My Paternal Family and Russia

The family of my father Zoltán came from Levoča in present-day East-Central Slovakia. At the time, of course, Czechoslovakia was one country but before that it was part of the Hungarian Crown Lands (of St. Stephen) in the Austro-Hungarian Empire (Dual Monarchy), as a result of the Austro-Hungarian Compromise of 1867. So my father spoke Hungarian. This was common among those of Jewish ancestry, for whom the Hungarian language was made legally official alongside German as a result of the formation of the Dual Monarchy.

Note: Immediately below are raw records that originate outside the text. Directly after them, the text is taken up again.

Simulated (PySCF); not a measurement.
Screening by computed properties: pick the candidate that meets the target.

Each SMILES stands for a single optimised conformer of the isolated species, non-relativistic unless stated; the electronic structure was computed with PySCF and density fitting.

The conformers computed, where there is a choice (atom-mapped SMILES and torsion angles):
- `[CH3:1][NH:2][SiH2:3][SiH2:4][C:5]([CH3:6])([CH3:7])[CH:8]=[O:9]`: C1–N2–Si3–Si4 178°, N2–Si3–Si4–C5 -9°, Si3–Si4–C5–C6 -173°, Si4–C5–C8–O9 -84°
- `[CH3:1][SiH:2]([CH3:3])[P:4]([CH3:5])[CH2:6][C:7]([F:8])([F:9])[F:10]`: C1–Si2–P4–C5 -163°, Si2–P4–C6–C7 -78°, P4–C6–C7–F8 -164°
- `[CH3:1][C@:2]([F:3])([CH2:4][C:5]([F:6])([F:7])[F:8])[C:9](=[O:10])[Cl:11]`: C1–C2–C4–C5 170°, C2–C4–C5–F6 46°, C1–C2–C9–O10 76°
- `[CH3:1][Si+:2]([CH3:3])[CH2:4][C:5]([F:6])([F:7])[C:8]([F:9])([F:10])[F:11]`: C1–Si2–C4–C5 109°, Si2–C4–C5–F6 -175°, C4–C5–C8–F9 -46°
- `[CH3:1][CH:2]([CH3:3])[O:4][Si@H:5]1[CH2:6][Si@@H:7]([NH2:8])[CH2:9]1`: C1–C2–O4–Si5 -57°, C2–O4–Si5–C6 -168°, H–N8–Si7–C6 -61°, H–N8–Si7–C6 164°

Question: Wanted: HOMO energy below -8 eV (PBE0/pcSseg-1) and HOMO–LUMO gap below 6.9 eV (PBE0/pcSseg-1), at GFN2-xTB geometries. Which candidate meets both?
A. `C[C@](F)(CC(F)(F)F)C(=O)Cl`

It is an interesting fact that he met my mother, Maria, a Catholic Hungarian from the village of Rakamaz (near Tokaj in present-day Hungary. The vineyards of the wine are named after the town), a mere 100 miles from Levoča). They met in North Devon where he heard Maria speaking Hungarian with her lifelong best friend, also from Rakamaz as they were out cycling together in 1939. This was in the era of poor East European young women seeking employment in the UK, and both Maria and Anna had done so. So Maria and her husband-to-be both came to England as an indirect result of the 1930s recession, though for quite different reasons: my father as a political refugee and my mother as a poor girl seeking work.

Levoča is in the foothills of the Carpathian Mountains in the Low Tatra. The Tatra Mountains are on the border of Poland and Hungary. The High Tatra are even more remote and mountainous. The only reason I go into this detail is the strength of the Slovak partizans, which had the benefit of a large area of forested low mountains to base their resistance to the Nazis on, not far from Levoča.

I have visited Levoča as the last place in Slovakia my aunt took me to. It is a beautiful ancient walled town with gates set in a valley in the hills (at the time I was there in 1956, no cars were allowed inside the walls). The Wikipedia item on Levoča is worth looking at more closely, especially the Gallery of pictures.

Four of my relatives remaining in Levoča  survived the war, the rest died in Auschwitz, including my father’s parents and brothers. On that last trip to Slovakia we met the four survivors. Two of them – Lajos and Jolán – hid in  the forests where they were hidden during winter in barns, paid for by picking forest berries and mushrooms in the autumn. Slovakia was ruled by a quisling Priest called Jozef Tiso. You can read here about the History of the Jews in Slovakia. The other two, a married couple (Zoli and Cita), joined the Partizans. It is likely that they joined a Jewish Brigade, but I did not even know these existed until recently and so I didn’t ask. All I remember is that Zoli (I don’t even remember his surname, but probably Lajos and Jolán’s son) was in danger of being shot by a mistrusting partizan when he tried to join the partizans.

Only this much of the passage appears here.